From CNN: How TED Got Famous

Source: cnn.com

Source: cnn.com

Anyone involved in spreading ideas can learn a lesson from this terrific cnn.com article, “How TED Got Famous.” It talks about how the TED Conference exploded its influence and brand awareness by essentially giving away its intellectual property. Or perhaps I should say, “sharing it freely.” It started offering free, online access to videos of talks given at its conferences and then doubled the price of its conferences, only to sell out a year in advance.

If that sounds completely counterintuitive to you, read the article. Notice the statistics. Ask yourself how many people knew what a “TED talk” was 10 years ago vs. now.

TED has become the GO-TO in its space.

A natural inclination with thought leadership and content marketing efforts is to hold back, particularly for organizations that market intangibles and/or expertise. They fear that if they give away their ideas, talk freely about their methodologies, or teach people how to fish, then they won’t be needed. Why would anyone buy what I’m giving away for free? Well, you’d be surprised. Think of your thought leadership efforts as free samples. For the people who need what you’re selling, they are going to read/watch your material and want to know more. And guess what? Even if you teach them to fish, you’d be surprised at how few people have the time to fish and would just as soon hire someone to fish for them. When they read about your unique style of fishing and why it’s more effective, and when that resonates with them, they’ll call you in.

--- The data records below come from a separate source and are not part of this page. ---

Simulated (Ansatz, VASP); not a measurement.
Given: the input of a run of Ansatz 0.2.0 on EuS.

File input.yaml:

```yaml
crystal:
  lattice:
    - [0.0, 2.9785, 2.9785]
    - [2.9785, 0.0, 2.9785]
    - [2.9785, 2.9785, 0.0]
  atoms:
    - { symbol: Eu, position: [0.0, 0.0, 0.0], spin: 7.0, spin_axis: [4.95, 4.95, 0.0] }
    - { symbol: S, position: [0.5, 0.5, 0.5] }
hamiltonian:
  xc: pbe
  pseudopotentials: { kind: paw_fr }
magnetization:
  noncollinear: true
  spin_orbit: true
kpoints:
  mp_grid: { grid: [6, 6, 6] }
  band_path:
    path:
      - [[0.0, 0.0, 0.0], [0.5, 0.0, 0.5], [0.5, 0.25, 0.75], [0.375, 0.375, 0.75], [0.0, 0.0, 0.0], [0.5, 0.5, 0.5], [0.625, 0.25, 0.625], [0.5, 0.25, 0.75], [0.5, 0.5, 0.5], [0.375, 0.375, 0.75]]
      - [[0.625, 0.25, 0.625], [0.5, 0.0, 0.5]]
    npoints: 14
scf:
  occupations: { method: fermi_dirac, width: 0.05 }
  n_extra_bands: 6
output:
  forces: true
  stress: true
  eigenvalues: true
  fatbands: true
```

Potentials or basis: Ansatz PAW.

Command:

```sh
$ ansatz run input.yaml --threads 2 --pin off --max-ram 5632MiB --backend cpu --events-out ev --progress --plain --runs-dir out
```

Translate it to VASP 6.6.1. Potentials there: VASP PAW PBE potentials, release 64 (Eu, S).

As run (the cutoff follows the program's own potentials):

Yes, some people will read your book and white papers or watch your online videos and never call you in. But they were probably never buyer candidates for your services anyway. However, they could become evangelists for you or send your material to someone who is. Yes, competitors could get their hands on your material, but if what you do is unique enough, they won’t be able to duplicate you on the basis of what you’ve published. They won’t be able to execute like you do.

Who can learn from this? How about content marketers, technology entrepreneurs, enterprise solution marketers, anyone selling to the C-suite, universities grappling with the perceived threat of online learning, other educators, and professional services organizations, for a start?